Building Planning

An examination of methods proposed in recent EW articles

After my comments on the article “Articulated Funiculator: The Sky Subway” (ELEVATOR WORLD, August 2013), which were published two months later, EW suggested a review of both this article and the related “Time for a Change” (EW, October 2013), because the systems for and planning of efficient vertical-transportation systems continue to be elusive problems. I gladly accept this challenge, because the planning of tall buildings presents a fascinating range of problems.

The first article describes a bold concept for integration of a paternoster-type system in the structural elements of tall buildings. I read this paper with interest, because it describes a complicated and ingenious construction in great detail. I regret to say that it is my view that this concept is not viable. The high rates of acceleration and deceleration (a 1-G environment) and the high speeds envisaged in this article are impossible propositions. The mechanical complications of the proposed system are probably an engineering nightmare. Moreover, a single high-speed train means zero transportation in case of failure.

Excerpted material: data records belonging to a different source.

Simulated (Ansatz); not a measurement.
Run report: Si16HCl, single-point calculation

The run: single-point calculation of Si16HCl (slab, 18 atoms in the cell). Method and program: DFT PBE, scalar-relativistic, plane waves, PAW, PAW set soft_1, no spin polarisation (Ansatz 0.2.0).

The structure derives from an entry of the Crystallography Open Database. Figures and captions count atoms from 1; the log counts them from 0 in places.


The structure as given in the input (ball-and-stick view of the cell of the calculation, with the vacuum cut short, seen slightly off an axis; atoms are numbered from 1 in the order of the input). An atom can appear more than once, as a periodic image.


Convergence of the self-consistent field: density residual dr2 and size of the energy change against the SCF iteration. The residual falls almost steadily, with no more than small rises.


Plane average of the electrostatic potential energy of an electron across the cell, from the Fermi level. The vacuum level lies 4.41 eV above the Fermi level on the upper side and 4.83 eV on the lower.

The elevator industry has done a lot of R&D in the field of elevator technology but has neglected the problems of the application of its products. . .

The second article criticizes the lack of elevator innovation since the device’s early beginnings. I empathize with this concern. The elevator industry has done a lot of R&D in the field of elevator technology but has neglected the problems of the application of its products (i.e., their use and importance as vertical-transportation systems). This neglect has, in particular, negatively affected the development of group controls. I have referred to these problems in other articles and will herein limit my reaction to the ideas of the second article.

I fully agree that the hoistways of groups with “single-box” cars occupy a huge amount of building space. Also, the conclusion of the article, stating that all structural loads must be put at the building perimeter, is undoubtedly correct. However, the suggestion, “to put the architectural and structural programs first, then design the vertical-transportation systems to fit” is very wrong. To design a 200-floor structure may be considered easy. But, what should be done if, afterward, a satisfactory solution for moving 15,000 building users is not found?

The main purpose of a tall building is not the building itself; its purpose is to provide floor space in which to work and/or live (i.e., to serve people). These people must be able to go in and out of a building very quickly. For the efficient use of floor areas, groups of local elevators should be positioned in central locations. The use of hoistways as structural elements was a practical solution that, in the past, did not affect group operations. However, structural designs may well have caused undesirable restrictions for group configurations.

Express elevators to sky lobbies can (and probably should) be positioned at the perimeters of tall buildings. They can probably be distributed over the perimeter, because intelligent controls will always guide each passenger to the nearest next-departing car by means of direct communication via mobile phones. Integration of six or more triple-deck express elevators in the structural elements at the perimeter would be a good solution for moving many passengers to and from sky lobbies – for example, on levels 100 and 200. It is easy and attractive to provide short walkways to the central positions of local groups from the perimeter of a sky lobby.

Planning Local Groups

In the past, the greatest problem for the planning of efficient local groups was the lack of knowhow in respect to the theoretical performance potential of groups. The discovery of the inherent relativity of group characteristics has solved this problem, because it has made the performance potential of groups transparent. Intelligent destination group controls will enable any group to deliver its specific best-possible performance under all traffic conditions.

The configuration of groups define their performance potential (i.e., the planning of local groups is now an exact process that enables contractual guarantees for group service qualities). Intelligent controls also enable the minimizing of space and energy requirements. My most recent article, “Performance Analysis” (EW, January 2014), outlines their basic potential but does not cover their limits.

Intelligent destination group controls will enable any group to deliver its specific best-possible performance under all traffic conditions.

I hope the authors of the articles under review feel encouraged by this reaction, because all of us (including architects and consultants) should motivate the elevator industry to give more attention to the application of their products in tall buildings. Their articles have encouraged me to formulate thoughts on this topic.

I thank EW for its interest in my work and the publication of my articles. This has brought thousands of visitors to my website (elevatorgroupcontrols.com) but amazingly few reactions. At any rate, no one has denied the inherent relativity of group characteristics or the innovation potential of intelligent group controls.